A number of key terms are used without explaining what they mean. For example, the keyword base is used in chapter 5 without any previous reference. Examples are inadequately explained and so are some key concepts, which require the reader to refer to other text on the subject. The organization of the book could also have been better. The chapter on collections might have followed the chapter on generics to avoid duplication of explanation of a number of related concepts.

A number of other concepts are either vaguely or at times inaccurately explained. A striking example is the explanation of string immutability in chapter 3. It suggests that string immutability refers to storage of each string in a fixed space to optimize CLR runtime requiring operations on strings to return modified copies of the original string. Thus, in a round about manner it is suggested that strings are read-only, as precisely suggested by the MSDN topic on strings.

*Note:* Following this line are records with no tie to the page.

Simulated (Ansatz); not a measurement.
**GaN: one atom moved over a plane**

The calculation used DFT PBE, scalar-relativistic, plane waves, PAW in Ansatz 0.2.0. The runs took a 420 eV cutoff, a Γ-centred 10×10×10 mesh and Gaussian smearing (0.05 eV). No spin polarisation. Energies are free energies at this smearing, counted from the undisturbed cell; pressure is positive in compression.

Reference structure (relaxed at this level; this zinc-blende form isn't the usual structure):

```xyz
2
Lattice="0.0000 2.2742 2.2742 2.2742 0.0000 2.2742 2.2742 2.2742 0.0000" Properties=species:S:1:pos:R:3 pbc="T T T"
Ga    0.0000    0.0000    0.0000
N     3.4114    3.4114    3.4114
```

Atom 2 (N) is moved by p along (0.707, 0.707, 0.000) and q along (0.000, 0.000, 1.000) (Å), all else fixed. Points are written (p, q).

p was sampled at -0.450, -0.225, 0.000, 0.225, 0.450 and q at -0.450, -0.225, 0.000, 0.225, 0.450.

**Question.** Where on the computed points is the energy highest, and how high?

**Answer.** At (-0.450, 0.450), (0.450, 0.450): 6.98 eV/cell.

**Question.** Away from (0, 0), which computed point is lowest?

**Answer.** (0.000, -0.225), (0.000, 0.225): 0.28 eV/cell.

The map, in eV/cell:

However, there is some interesting explanation of various aspects of the language and the framework. For example, the chapter on optimization of .Net code explains the performance impacts of autoboxing and auto-unboxing in method calls. This chapter also gives an interesting introduction to the Performance Wizard and FxCop (.Net static code analysis utility).

I would recommend this book with a caution. It is a reasonable broad overview of the .Net framework using the C# language. However, any detail, even at an intermediate level requires referring to some other text on the subject (e.g., Programming C# by Jesse Liberty) as well as the MSDN. The book is not adequately indexed making it difficult to refer to topics using keywords, a common practice used by most developers.